Island Park businessman who erected menorah 40 years ago honored
Bitter winter winds, snow and freezing rain never kept Bernard Ross from lighting the 10-foot menorah he had worked so hard to bring to Island Park in 1979.
Forty years later, his family and friends honored the affable jewelry designer and manufacturer who lovingly tended to the menorah every Hanukkah for 20 years with a plaque that recognizes his efforts.
Ross died in 2016 at the age of 95 on the first day of Hanukkah.
“He thought it was important,” his son, Peter Ross, 71, said after the menorah lighting on Sunday night, the first day of Hanukkah. “He felt very strongly that the village should have a religious menorah.”
Bernard Ross moved his family from Brooklyn to Island Park in the 1954, and eventually centered his business there as well. An active member of the Jewish Center of Island Park, now known as the South Shore Jewish Center. He was determined to have a menorah in a public space for Hanukkah, just as a nativity scene was there to celebrate Christmas.
He launched an effort to raise funds from other local merchants to have a menorah constructed and then placed on the Village Green on Long Beach Road every holiday season.
“It was difficult,” said Erwin Goldenberg, 90, a friend of Ross. “Some people didn’t want to donate anything. But he got it done and we’ve been grateful ever since.”
The money Ross raised paid for the materials and local company Comparative Designs built the menorah for free. The first public lighting took place in 1979.
Every year, he would walk from his nearby business to unlock an electrical box and manually flip a switch. He continued that annual tradition until he retired and moved to Florida about 20 years later, according to his family. Other members of the temple have taken over his duties.
“I hope he was watching today and I think he would find it phenomenal 40 years later he was being honored,” said his younger son Steven Ross, 65, who traveled from Massachusetts for the ceremony.

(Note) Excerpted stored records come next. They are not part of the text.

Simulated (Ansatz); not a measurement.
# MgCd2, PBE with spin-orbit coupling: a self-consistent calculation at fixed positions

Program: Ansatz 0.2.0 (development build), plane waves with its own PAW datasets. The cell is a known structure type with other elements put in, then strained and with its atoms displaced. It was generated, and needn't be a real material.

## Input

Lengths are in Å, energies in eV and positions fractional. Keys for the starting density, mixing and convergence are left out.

The eight-day holiday celebrates the successful revolt of the Maccabees in 160 B.C. and rededication of the Second Temple in Jerusalem. According to the tradition, there was only enough oil to keep a lamp in the temple lighted for one day, but the lamp burned for eight days.
Jewish people celebrate Hanukkah by lighting one candle of a menorah each day for eight days. The ninth candle in the center is called the shamash.
“He would light up the room because of his kindness to other people,” Peter Ross said of his father. “And I realized the way the first candle, the shamash, lights up the other candles and lights the menorah, that was basically his personality that he would go in and light up other people with warmth and kindness. So the menorah is really symbolic of him and his personality and the holiday of Hanukkah.”